Lockheed Martin has received an approval from the US Government Accountability Office (GAO) to start managing operations of the Department of Defense's (DoD) worldwide data network, the Global Information Grid (GIG).
Awarded by the US Defense Information Systems Agency (DISA) in June, the $4.6bn Global Systems Management Operations (GSM-O) contract was withheld after the losing bidder, SAIC, protested the decision and accused the agency of conducting 'unreasonable proposal evaluations'.
SAIC, which has managed the GSM-O contract since October 2001, claimed that Lockheed had unequal access to the contract information due to an organisational conflict of interest (OCI).

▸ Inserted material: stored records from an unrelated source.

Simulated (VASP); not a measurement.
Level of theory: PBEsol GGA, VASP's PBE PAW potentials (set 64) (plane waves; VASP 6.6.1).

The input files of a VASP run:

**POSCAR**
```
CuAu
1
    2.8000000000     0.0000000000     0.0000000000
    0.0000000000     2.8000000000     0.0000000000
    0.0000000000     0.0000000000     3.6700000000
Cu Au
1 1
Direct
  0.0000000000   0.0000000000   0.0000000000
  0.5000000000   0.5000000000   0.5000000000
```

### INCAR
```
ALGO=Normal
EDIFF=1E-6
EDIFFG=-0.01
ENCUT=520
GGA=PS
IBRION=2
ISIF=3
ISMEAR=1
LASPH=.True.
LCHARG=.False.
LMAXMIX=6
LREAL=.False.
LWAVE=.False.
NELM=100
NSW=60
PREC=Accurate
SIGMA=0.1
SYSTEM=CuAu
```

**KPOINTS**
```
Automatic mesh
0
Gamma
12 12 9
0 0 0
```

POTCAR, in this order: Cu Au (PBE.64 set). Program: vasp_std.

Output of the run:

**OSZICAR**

However, the claims were rejected by GAO citing the proposal as 'reasonable and consistent with [the] solicitation's evaluation criteria', and asked Lockheed to move ahead with the contract.
Lockheed Martin Information Systems and Global Solutions-Defense president Gerry Fasano said the team was ready to start work with DISA for improving the speed and efficiency of information exchange between the commanders, allies and dismounted soldiers worldwide.
"Our team has maintained a high-state of readiness to effect a smooth transition and an efficient, progressive path forward for the DISA," Fasano added.
The seven-year contract has an initial three-year performance period of $1.9bn, and includes two two-year options that bring the overall contract value to a maximum of $4.6bn.
Under the deal, Lockheed-led team will be responsible for network provisioning, operations, assurance and maintenance throughout the DoD's network systems.
Led by Lockheed, the GSM-O team includes AT&T, ACS, Serco, BAE Systems, ManTech, as well as other specialised and small businesses.
Part of three DISA Global Systems Management contracts, the GSM-O offers programmatic, operations, engineering services, material, equipment and facilities to support lifecycle management of the GIG network.